I’ve been a mum for three and a half years, and I’ve only recently started to enjoy it.
When I say that, I don’t mean that I hated being a mum before that. But it’s only now that I can look back on my time as a mum, so far, that it has dawned on me that motherhood feels different now. This feels like a terrible confession to make, so allow me to explain.
When my daughter was very young, I struggled. When I went back to work, I coped much better, but I used to dread the weekends coming. Isn’t that awful? As the weekend approached, I’d have an anxious knot form in my stomach, worried about how I’d cope all weekend, at home with my family. My family, who are lovely and amazing, might I add. Mr P is one of those real hands-on dads who’d get up with me for every night feed and who splits everything we have to do 50/50 (actually, he probably does more around the house than me….) And my gorgeous baby daughter (as she was then), learning to walk and reacting with joy to watching In The Night Garden. We’d do fun stuff at the weekend, like visit the park, but the days were based around her naps, her snacks, making sure she didn’t kick off and start screaming in public (like all one-year-olds inevitably do). I was a big ball of anxiety.
Other mums would speak about (or blog about) how blissful life with their kids was. Some would tweet about being sad that the school holidays were over and the kids were going back to school. Some would say that being a mum was their calling. And I just didn’t really get it. I’d look at what they were saying, and then look again at my life, and how I was feeling, and it didn’t add up. There were moments of joy, of bliss, and I never once wished I wasn’t a mum. But I didn’t really ‘get’ motherhood.
But recently, something must have changed, because I don’t feel like that anymore. Now, I genuinely look forward to seeing my daughter every day after work. I’ll be sitting on the train home (or standing, wedged in between a cross city worker or two) and I’ll smile, thinking about seeing her little face. I get that Friday Feeling again – a real excitement about the weekend arriving and knowing I’ll be spending time with my family. Whether we have no real plans, and we’ll just be lounging around in our PJs, watching TV, playing shop and drawing… or whether we have an action-packed weekend of seeing friends and squeezing in a birthday party or two… I know we’ll have a brilliant weekend.

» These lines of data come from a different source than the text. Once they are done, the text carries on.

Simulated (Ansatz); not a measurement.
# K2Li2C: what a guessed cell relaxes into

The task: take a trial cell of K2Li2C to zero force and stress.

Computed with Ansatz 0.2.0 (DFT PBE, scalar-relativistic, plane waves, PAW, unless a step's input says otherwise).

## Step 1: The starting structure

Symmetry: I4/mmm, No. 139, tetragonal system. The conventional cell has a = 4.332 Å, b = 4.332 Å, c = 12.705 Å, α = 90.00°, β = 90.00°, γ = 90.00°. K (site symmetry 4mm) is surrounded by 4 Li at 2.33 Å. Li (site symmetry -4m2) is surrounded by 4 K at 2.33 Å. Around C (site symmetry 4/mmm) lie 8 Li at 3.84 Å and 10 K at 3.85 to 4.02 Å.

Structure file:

Now that my daughter is three, we have real conversations. She asks (a lot of) questions, like “Why do mummies have boobs?” and “Why are there pipes under the road?”. She makes me laugh with her daft facial expressions and voices. We have kitchen discos (her waving a wand, me riding a hobby horse) and she reads us stories (she can’t actually read – she’s not a genius – she just remembers the stories and repeats them to us.) She runs through to our bedroom every morning, shouting “morning time!” before climbing up onto our bed and giving me the best cuddle ever. We play teachers, where she tells me where to sit, what my name is (I’m usually Little Georgina) and she is teacher, telling me what to do. We sing along to Frozen, loudly.
I love hanging out with her. She’s such a cool little person. All my anxiety and worry about family time has vanished, and I’m enjoying being a mum.